This is the fourth post in the series on inequality in South Australia. The previous posts focused on different aspects of inequality in the distribution of income. This post looks at the distribution household wealth, again based primarily on the 2019-20 ABS Housing Income and Wealth data released this year.
Wealth Distribution Between Households
It is well-known that the distribution of wealth is far more unequal than the distribution of income. This is a function of both the cumulative impact of income differentials over years, as well as the ability of wealth to beget wealth (through capital gains and higher average returns on capital).
Nationally, the households in the highest wealth quintile hold 62.2% of all household wealth in Australia, while the bottom 40% of households account for on 6.1% of wealth. The P90/P10 wealth ratio sees the high-wealth households (90th percentile) owning some 52 times the wealth of the low-wealth households in the 10th percentile. (By contrast, households at the 90th percentile earn around 9 times the income of the low-income (10th percentile) households.

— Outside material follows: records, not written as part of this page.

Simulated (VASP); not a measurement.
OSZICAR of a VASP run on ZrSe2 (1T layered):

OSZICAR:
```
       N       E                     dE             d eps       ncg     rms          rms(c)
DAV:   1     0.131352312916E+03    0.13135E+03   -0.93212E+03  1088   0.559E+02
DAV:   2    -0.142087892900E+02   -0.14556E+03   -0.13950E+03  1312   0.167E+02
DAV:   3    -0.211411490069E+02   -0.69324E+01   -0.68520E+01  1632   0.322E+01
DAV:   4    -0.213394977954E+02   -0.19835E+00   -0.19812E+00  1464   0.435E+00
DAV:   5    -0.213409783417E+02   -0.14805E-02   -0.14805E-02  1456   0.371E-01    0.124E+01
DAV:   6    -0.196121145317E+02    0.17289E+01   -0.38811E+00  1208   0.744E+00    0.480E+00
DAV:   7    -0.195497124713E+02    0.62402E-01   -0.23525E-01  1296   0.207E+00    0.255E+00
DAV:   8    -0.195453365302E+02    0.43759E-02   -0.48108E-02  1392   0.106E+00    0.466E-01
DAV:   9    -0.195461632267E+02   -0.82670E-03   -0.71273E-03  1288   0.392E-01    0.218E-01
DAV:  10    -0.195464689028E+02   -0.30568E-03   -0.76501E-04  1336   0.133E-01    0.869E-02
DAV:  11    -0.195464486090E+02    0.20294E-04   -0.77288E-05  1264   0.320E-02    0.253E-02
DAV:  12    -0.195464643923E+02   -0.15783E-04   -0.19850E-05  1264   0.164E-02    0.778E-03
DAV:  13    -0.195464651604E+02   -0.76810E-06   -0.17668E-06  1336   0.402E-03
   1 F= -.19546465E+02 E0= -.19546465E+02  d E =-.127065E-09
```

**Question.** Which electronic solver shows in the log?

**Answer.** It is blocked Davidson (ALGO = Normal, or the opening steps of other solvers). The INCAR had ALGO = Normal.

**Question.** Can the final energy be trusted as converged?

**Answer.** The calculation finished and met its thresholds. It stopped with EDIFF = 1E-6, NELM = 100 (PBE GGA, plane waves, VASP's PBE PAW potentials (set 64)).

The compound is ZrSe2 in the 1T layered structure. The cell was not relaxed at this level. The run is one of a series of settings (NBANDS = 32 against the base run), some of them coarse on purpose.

There is clearly a massive inequality in wealth distribution, but it is important to note that these high wealth households are not necessarily high-income households. Most obviously wealth accumulates over a life-time and at some point people retire which may leave them with some wealth but low incomes. The ABS data suggests that the wealth-income correlation is not straightforward. For instance, 10% of high-wealth households had low-incomes, while only one-third of low-income households also had low wealth. However, Piketty’s work highlights the correlations at the very top of the income/wealth spectrums where income from capital (wealth) becomes the dominant income stream.
Unfortunately, the ABS does not publish wealth ratios or wealth-by-quintile of data on a state basis, so there is limited data on wealth inequality within South Australia. However, there is some useful data on wealth distribution between states.
SA share of total household wealth
As with previous posts, I start with aggregate wealth rather than the ABS household averages because the aggregates adjust for differences in population. The graph below shows the various state and territory share of total wealth held by households in 2019-20, but plotted against the share of total income and population. It can be seen that NSW and Victoria have a greater share of wealth than of total current income, while Queensland and WA a higher share of income than wealth. South Australia’s share of the total wealth held by Australian households is quite close to its share of income (wealth 6.5% of total, income 6.3%), but both are below the state’s population share.
While this graph is a snapshot of 2019-20, the long-term trends are not easy to discern. My previous post showed that South Australia’s share of national household income has declined over the last two decades, driven in large part by a declining share of the population. However, the columns in the graph below, which show the state’s share of total household wealth, do not show a similar pattern of decline – or any pattern really. This could be a trick of data unreliability (wealth data is less reliable than income data), or of different structures of household wealth (see below) or different levels of indebtedness (which would impact on net wealth – although the data is not available over the long term).
I have included this time series data for completeness, but I draw no conclusions from it. Nor can I draw any conclusions on the distribution of wealth between households in Adelaide and the rest of the state. Even though the ABS publishes it, the regional wealth data has such high margins of error I would not rely on it. I think the primary take-out of the data above is that South Australia’s share of national household wealth is lower than its share of population. Or put another way, wealth (like income) is disproportionately held elsewhere – and with only around 6% of both wealth and income, this makes it difficult for South Australia to have an impact on Australia’s political economy.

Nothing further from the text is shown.